Let $F(x)$ denote the field of quotients of the ring $F[x]$. Prove that there is no element in $F(x)$ whose square is $x$.
Solution:If possible let $\frac{f(x)}{g(x)} \in F(x),g(x)\neq 0$ such that $\left( \frac{f(x)}{g(x)} \right)^2 =x$ then $f(x)=\sqrt x g(x)$ which is not in $F$[x].
which is a contradiction to our initial assumption $f(x)\in F$[$x$].
Hence the result.
You want to show that the hypothetical element $\sqrt{x}$ isn't in $F(x)$.
But you are already assuming this conclusion is true in your proof (it seems): why else would $\sqrt{x} g(x)$ not be in $F(x)$? $g(x)$ certainly is, and $F(x)$ is closed under multiplication.

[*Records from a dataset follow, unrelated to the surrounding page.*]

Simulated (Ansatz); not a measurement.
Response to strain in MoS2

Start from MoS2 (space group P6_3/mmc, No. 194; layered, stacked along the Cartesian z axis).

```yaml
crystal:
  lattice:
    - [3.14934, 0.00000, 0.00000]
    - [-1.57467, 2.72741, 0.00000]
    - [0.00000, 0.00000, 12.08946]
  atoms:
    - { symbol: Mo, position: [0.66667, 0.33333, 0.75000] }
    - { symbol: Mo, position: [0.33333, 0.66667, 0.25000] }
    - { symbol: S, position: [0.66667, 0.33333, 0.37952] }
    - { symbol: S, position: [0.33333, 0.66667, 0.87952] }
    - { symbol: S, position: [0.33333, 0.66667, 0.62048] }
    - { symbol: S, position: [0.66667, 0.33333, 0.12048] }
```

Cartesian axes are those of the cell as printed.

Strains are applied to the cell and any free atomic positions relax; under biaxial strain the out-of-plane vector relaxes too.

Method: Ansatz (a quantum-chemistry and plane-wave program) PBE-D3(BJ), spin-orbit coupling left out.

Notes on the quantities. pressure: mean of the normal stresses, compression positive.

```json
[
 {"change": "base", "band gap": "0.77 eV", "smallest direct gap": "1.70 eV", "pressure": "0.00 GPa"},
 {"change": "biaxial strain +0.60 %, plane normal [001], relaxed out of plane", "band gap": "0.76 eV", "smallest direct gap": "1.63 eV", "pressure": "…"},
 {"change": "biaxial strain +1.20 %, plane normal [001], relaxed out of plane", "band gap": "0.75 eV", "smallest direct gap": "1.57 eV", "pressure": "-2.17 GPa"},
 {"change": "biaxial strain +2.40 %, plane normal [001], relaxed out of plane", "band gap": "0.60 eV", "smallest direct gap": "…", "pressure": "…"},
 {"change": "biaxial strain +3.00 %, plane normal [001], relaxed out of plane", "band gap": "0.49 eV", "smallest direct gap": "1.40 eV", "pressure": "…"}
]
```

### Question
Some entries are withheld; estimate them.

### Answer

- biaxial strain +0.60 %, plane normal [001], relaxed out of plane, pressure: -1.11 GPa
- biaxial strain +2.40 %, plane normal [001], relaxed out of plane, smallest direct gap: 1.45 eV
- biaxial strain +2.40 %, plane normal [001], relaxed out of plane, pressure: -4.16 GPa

So it seems to me that the proof might be circular.
As for applications of the result, it can be used to show that the rational numbers do not contain all of the square roots of the integers.
The argument is incomplete or incorrect without explaining how you deduce $\, \sqrt x\ g\not\in F[x].\,$
Many of the same proofs of irrationality of roots of integers also work here since $\,F[x]\,$ like $\,\Bbb Z\,$ is a UFD (even a PID), and the proofs only require that.
For example, $\,x\,$ is prime in $F[x]\,$ by $\,F[x]/(x) \cong F\,$ is a domain. Suppose a (wlog irreducible) fraction squares to $\,x,$ say $\,x = (f/g)^2\,$ so $\,x g^2 = f^2\,\Rightarrow\,x\mid f^2\,\Rightarrow\, x\mid f\,$ by $x$ prime. Cancelling $x$ yields $\,g^2 = (f/x)^2x\,$ so $\,x\mid g^2\Rightarrow\,x\mid g.\,$ Thus $\,x\mid f,g\,$ contra $\,f/g\,$ irreducible.
More generally, the simpler proof of the Rational Root Test works in any UFD, so any root of $\,Y^2 - x\,$ that is "rational" (i.e. $\in F(x))$ must be "integral" (i.e. $\in F[x]).\,$ But clearly it has no roots in $\,F[x]\,$ by comparing degrees. Or you could use Eisenstein's irreducibility test or related results.
Applications abound, e.g. it implies that adjoining $\,\sqrt x\,$ to $\,F(x)\,$ yields a quadratic extension field, so we can apply standard results of quadratic fields, e.g. every element can be written uniquely in the form $\,f + g\sqrt x,\,$ and in its fraction field we can "rationalize" denominators by by scaling by the conjugate, etc.
Iterating, we can prove function field analogs of classical results such as Besicovitch's theorem on linear independence of square-roots of primes or higher degree radicals (these are best done using Kummer theory of radical extensions). Such results about independence are necessary if one desires effective algorithms for computing in such algebraic function fields (e.g. such algorithms are used by most computer algebra systems, e.g. when using the Risch algorithm to integrate functions involving square-roots or higher degree radicands, or more general algebraic functions).